Friday, January 27, 2012

Why your technology sucks...

A close friend of mine has a favorite saying, which I hear far too often and goes like this… “It is what it is”. I think about those words on occasion when someone tells me the technology we manage really sucks. Happily those days are relatively few, and an occasional reality check about managing technology in a freestanding charter schools helps put things in perspective.

After all, it’s a Charter School… it is what it is!
The very essence of the Charter School movement is competition. And in the final analysis, that means producing more, with less; fewer resources across all departments, including technology. In a traditional school, with significantly more resources you will find that on some days, their technology also sucks.

Recently, our performance at a school came under criticism of this nature. My response is this post.
Two years ago we agreed to manage technology at a large K-12 Charter School. On staff was a full-time Network Engineer and regular student aids assisting with desktop management. We estimated that between 50-60 man hours were devoted each week to technology support. Our proposal, based primarily upon budgetary constraints, was a contract to provide the same level of support but doing so with only 8 hours of Network Engineer level work accompanied by 15 hours of desktop technician level work each week. If you do the math, that’s a 70% reduction in man hours.

We started our engagement by suggesting infrastructure improvements to both simplify administrative tasks and allocate some technical tasks to staff members. We made modest system improvements and implemented a help desk solution to track our progress.
Fast forward two years, and you will find that in most objective measures that technology is slightly better, but still lacking. In my opinion, that is a success story. Understandably, from the perspective of several users, the technology still “sucks”. And while this is a reasonable response and we understand occasional frustrations, “ It is what it is”.
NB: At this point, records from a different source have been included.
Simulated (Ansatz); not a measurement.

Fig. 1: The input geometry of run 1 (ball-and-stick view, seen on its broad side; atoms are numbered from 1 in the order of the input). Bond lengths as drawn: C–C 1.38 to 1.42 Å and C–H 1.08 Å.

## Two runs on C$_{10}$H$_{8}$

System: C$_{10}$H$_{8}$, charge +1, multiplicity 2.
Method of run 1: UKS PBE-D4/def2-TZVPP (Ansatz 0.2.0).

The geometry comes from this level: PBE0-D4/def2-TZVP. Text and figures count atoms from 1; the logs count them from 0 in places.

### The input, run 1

Now, don’t mistake my message. There is no excuse for mediocre service and our intent is to always improve upon our processes.  And we continually adopt new management practices as we discover them. But if there is not a slight degree of discomfort with the level of service provided, I submit you are over budgeting for those resources. It would be nice to have sufficient resources to pay teachers what they are worth, buy whatever supplies we want, have gourmet lunches, and have an IT department – but that is not the world in which I live, nor is it the world in which most charter schools exist.
If you regularly have those “our technology sucks” days, here are a few immediate things you can do to make it better.

1.       Have regular technology meetings, or devote regular time in staff meetings to discuss technology support. Get specific details about problems your staff experience, evaluate the commonality of the problem, and decide upon an acceptable level of resolution.  An unresolved issue for a single user is very annoying, but compared to an entire system outage affecting a large portion of the staff, it can probably wait.

2.       Find an objective way of measuring and reporting on the performance of your technology support team. This is most easily measured by a case or service issue resolution report. How many service tickets are created vs. resolved is much more relevant than a list of things that did not get resolved. It is possible that your expectations are mathematically impossible, given your available resources.

3.       Conduct periodic surveys on the subject of technology. Invest sufficient time gathering a broad-based consensus about what works in your organization and what does not. Be willing to accept the fact that your processes and policies may be counterproductive and a barrier to technical innovation. Be open to change driven by well informed and reasoned consensus.

4.       Don’t be unduly swayed by a few vocal users to adopt systems or solutions that don’t align well with your mission and your methods. And be sure to consult with your technology support team about proposed changes to gain perspective about compatibility and ease of implementation. Ideas that work well in a single classroom may not scale to the entire school, but in fact may add unnecessarily to the level of complexity in your organization.

5.       Recognize the inherent challenges of an overbuilt infrastructure. This is a common challenge in charter schools who model infrastructure after traditional schools, only to find that large sized enterprise solutions are not only expensive to install, they are expensive to maintain. Technology scales up quite well (meaning expands), but scales down only with great difficulty. If you have sufficient infrastructure to run an entire district, you’ll be hard pressed to keep it running on a budget for technology that is sized correctly.

There is no “happily ever after” in this story. If you are struggling to keep the doors open, pay for teachers, and maintain or build facilities; chances are you will struggle to keep all of the computers working perfectly all of the time. But finding an acceptable level of support is possible.  
And the next time someone tells you that your technology sucks, just smile and agree with them. Then kindly quote one of my favorite sayings. It goes like this… “Nothing is so bad that it cannot be made worse by complaining about it.”